I am definitely . (dot-multiplying) the matrices for correct multiplication.
FullSimplify made no difference.
Neither have combinations with TrigReduce / expanding algebraically before simplifying.
I've taken indices from the final matrix and tryed to simplify them while isolated, to no avail, so the problem isn't due to the use of matrices.
I've also tried to multiply the first two matrices, simplify, and then multiply that with the third matrix; however, this produced the same results as before.
I thought Simplify automatically crossed into all levels of Heads, so I didn't need to worry about mapping, but even where zeros would be expected as outputs in the matrix, there are terms, and where we would expect terms, there are close answers, plus a host of sin and cosine terms that do not reduce.

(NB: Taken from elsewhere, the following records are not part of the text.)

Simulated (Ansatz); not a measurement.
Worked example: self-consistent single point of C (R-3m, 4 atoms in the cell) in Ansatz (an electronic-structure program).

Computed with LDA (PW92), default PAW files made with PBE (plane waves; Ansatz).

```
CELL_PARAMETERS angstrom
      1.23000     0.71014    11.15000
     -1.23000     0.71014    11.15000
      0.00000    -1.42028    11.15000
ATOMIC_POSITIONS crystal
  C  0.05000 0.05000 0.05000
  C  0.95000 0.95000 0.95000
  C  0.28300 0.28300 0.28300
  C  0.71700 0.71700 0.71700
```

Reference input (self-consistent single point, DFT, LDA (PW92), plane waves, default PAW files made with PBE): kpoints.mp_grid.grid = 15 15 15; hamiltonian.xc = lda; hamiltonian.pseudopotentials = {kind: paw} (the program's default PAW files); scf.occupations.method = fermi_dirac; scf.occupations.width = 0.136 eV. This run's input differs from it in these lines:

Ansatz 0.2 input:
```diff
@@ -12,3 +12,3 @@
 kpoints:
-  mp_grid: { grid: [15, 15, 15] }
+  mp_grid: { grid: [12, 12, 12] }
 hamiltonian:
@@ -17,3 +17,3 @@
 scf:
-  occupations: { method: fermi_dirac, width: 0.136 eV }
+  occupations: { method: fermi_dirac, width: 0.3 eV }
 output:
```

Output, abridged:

Does anyone frequent any type of technique with Simplify to get more preferable results, in contrast to solely using Simplify?
If there are assumptions on parameter ranges you will want to feed them to Simplify. The following simple examples will indicate why this might be useful.
In[218]:= Simplify[a*Sqrt[1 - x^2] - Sqrt[a^2 - a^2*x^2]]
Out[218]= a Sqrt[1 - x^2] - Sqrt[-a^2 (-1 + x^2)]
In[219]:= Simplify[a*Sqrt[1 - x^2] - Sqrt[a^2 - a^2*x^2],
Assumptions -> a > 0]
Out[219]= 0
Assuming this and other responses miss the mark, if you could provide an example that in some way shows the possibly bad behavior, that would be very helpful. Disguise it howsoever necessary in order to hide proprietary features: bleach out watermarks, file down registration numbers, maybe dress it in a moustache.
Daniel Lichtblau
Wolfram Research
As you didn't give much details to chew on I can only give you a few tips:
Mma5 is pretty old. The current version is 8. If you have access to someone with 8 you might ask him to try it to see whether that makes a difference. You could also try WolframAlpha online (http://www.wolframalpha.com/), which also understands some (all?) Mma syntax.
Have you tried comparing your own and Mma's result numerically? Generate a Table of differences for various parameter values or use Plot. If the differences are negligable (use Chop to cut off small residuals) the results are probably equivalent.
Cheers -- Sjoerd